In reply to Bruce Hooker:
> I'm flattered but I don't think anything I say can be considered "early 21st century" but as for the definitions I cited they were from UN documents and dated back to 1948.
I've been arguing within these parameters all along.
>Since there have been many other ideas expressed on the subject, in particular bringing in deliberate attempts to destroy a culture, which is particularly pertinent concerning the Israelis
Interesting. Do any of these ideas have a legal standing which would actually, you know, result in any kind of prosecution? Or allow the UN, or a major govt, to say "this is legally a genocide" - as the UN have been saying the Israelis and Hamas have both been committing war crimes?

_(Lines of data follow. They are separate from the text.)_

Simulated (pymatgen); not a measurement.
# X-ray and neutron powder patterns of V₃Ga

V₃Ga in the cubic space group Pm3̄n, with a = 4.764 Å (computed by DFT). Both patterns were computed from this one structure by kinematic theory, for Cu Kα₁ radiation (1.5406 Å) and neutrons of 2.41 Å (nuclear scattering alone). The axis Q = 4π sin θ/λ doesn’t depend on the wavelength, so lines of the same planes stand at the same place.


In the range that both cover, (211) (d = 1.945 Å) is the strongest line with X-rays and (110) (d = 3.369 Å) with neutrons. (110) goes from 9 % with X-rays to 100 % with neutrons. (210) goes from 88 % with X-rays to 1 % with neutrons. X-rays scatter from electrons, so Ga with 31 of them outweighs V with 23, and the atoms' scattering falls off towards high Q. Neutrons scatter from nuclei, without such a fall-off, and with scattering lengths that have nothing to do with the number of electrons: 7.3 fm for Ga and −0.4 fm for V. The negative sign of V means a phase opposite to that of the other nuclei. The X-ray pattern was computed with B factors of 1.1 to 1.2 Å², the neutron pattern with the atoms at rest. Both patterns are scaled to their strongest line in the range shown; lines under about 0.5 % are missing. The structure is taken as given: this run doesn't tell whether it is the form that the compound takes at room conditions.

> I could spend hours replying to other points but could you at least react on this idea of obliteration of a culture and physical country, names included?
> Genocide is a cumulative thing
So what time period are you using? The Holocaust, the Armenian Genocide, Rwanda - all occured within fairly tight time frames. A policy of mass kiling was decided upon, set up, huge numbers of people were murdered. You haven't settled upon a date which this started, first it was 19th century, then from 1948. Can you give a rough starting date as to when the Israelis' policy of mass murder was instituted (and who decided upon it). When did the mass murder begin?
> The Israeli method is different, opportunistic, in 47-48 they killed many and drove hundreds of thousands out, never to return (something refused by the Geneva convention BTW) since at each Israeli/Arab war they have killed quite a few an driven more out.
Agreed. But this doesn't make it a genocide. If, as you said, it's opportunistic that would seem to mitigate against there being intent.
>The most horrendous invention that of Gaza, a strip of land, wired off and used as a concentration camp, but one that they whittle down by regular massacres like the present one...
Gaza is an abomination, that is true. But is it actually a "concentration camp". I could think of many differences, for example a semi-functioning state exists in Gaza which is not usually the case in concentration camps.
Yes, they are killing lots of people, but are the population being "whittled down". If that were the case, wouldn't we see the population of Gaza slowly shrinking? But instead I think it's growing...
Quick question, Bruce. Why do you feel so strongly about the crimes of the Israeli govt, in comparision to the govts of Russia, Syria, Sri Lanka, N Korea etc? And why, as the world faces its second famine in five years, aren't you fuming to the same level about under-funded famine relief programmes, the results of which usually kill more people than bombs on Gaza do? (They certainly did in Somalia.)